Sunday, May 30, 2010

The Trinity

When I was about nine years old, I stood in the bathroom on the second floor of the house that I grew up in. I was looking in the mirror, and it hit me. I say “it” because I don’t know how to describe the event that occurred. All of a sudden, I began to wonder who I really was and how I had gotten to this planet, to this existence, to this tiny little bathroom on the second floor in New Haven, Connecticut. Where was I from, really? Why was I here? I remember that I pictured the stars in the universe and the feeling of such mystery and such a large unknown swallowed me. I was simply without any answers.

That experience has not left me. Every once in awhile, I still get overwhelmed with the mystery of my existence. But now I like to think of these experiences as glimpses of the Trinity.

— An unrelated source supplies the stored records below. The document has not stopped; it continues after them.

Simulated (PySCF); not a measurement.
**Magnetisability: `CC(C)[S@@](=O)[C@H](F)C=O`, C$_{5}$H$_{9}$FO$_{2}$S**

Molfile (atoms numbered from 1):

I believe that the Trinity is the highest conception of God that the human mind can fathom. It is the least inadequate way of referring to God. It was revealed to us by Jesus, who told us to go forth and baptize in the name of the Father and of the Son and of the Holy Spirit.

The Trinity tells us some essential aspects about God. It tells us that God cannot be understood. The notion that three persons could be one person and one could be three is simply not logical. It makes no sense! And that is the point. We cannot and must not ever think that we can understand God. If we think that we have grasped God, then whatever we are conceiving of is not God at all, but something that we have made up. The Trinity is God’s way of saying to us. “Give up on understanding me. I am Mystery.”

The Trinity also tells us that God is never lonely. God did not create humankind because God was experiencing some kind of loneliness. God has all love and all companionship within the divine self. We were made simply for the joy of it, as play.

Thirdly, the Trinity tells us that God is dynamic. God moves. God dances. The three persons of the Trinity are in an eternal dance of love and intimacy that we cannot even begin to contemplate. And when we love one another, that is when we live into the fullness of the image of God.

I myself am so grateful for the Trinity. It is a way of naming that crazy thing that happened to me in front of the mirror in the bathroom when I was nine. It is a way of naming God so that I can love God while always being reminded that I can never fully understand God.

To truly honor the Trinity is to give up on all fundamentalism. For we cannot war with one another about who is right about God if God is beyond our comprehension. When it comes to God, we cannot even begin to define the Mystery. We are to remain open and in awe, always listening and always respecting. For none of us have all the answers.